This man didn't have the vaguest idea of what was really going on inside his boy's head.
He looked into his own head and thought he saw the world, including his boy.
That's the case with so many of us. We're filled with our own rightness, our own
autobiography. We want to be understood. Our conversations become collective
monologues, and we never really understand what's going on inside another human
being.
When another person speaks, we're usually "listening" at one of four levels. We may be
ignoring another person, not really listening at all. We may practice pretending. "Yeah.
Uh-huh. Right."
We may practice selective listening, hearing only certain parts of the constant chatter of a
preschool child. Or we may even practice attentive listening, paying attention and
focusing energy on the words that are being said. But very few of us ever practice the
fifth level, the highest form of listening, empathic listening.

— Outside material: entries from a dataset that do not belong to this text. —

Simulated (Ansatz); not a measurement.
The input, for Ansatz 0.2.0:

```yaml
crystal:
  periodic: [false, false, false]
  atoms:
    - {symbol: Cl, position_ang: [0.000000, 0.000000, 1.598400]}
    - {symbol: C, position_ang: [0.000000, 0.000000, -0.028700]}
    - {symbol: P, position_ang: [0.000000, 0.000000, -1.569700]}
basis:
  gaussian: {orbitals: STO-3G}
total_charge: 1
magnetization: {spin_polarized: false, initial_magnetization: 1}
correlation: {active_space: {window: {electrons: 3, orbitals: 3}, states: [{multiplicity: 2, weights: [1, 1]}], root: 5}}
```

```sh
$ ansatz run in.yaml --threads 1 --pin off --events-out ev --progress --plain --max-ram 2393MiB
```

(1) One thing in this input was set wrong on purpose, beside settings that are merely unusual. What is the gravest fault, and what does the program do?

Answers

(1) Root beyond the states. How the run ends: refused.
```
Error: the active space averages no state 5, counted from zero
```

When I say empathic listening, I am not referring to the techniques of "active" listening or
"reflective" listening, which basically involve mimicking what another person says. That
kind of listening is skill-based, truncated from character and relationship, and often
insults those "listened" to in such a way. It is also essentially autobiographical. If you
practice those techniques, you may not project your autobiography in the actual
interaction, but your motive in listening is autobiographical. You listen with reflective
skills, but you listen with intent to reply, to control, to manipulate.
When I say empathic listening, I mean listening with intent to understand. I mean
seeking first to understand, to really understand. It's an entirely different paradigm.
Empathic (from empathy) listening gets inside another person's frame of reference. You
look out through it, you see the world the way they see the world, you understand their
paradigm, you understand how they feel.
Empathy is not sympathy. Sympathy is a form of agreement, a form of judgment. And it
is sometimes the more appropriate emotion and response. But people often feed on
sympathy. It makes them dependent. The essence of empathic listening is not that you
agree with someone; it's that you fully, deeply, understand that person, emotionally as
well as intellectually.
Empathic listening involves much more than registering, reflecting, or even
understanding the words that are said. Communications experts estimate, in fact, that
only 10 percent of our communication is represented by the words we say. Another 30
percent is represented by our sounds, and 60 percent by our body language. In empathic
listening, you listen with your ears, but you also, and more importantly, listen with your
eyes and with your heart. You listen for feeling, for meaning. You listen for behavior. You
use your right brain as well as your left. You sense, you intuit, you feel.
Empathic listening is so powerful because it gives you accurate data to work with.
Instead of projecting your own autobiography and assuming thought, feelings, motives,
and interpretation, you're dealing with the reality inside another person's head and heart.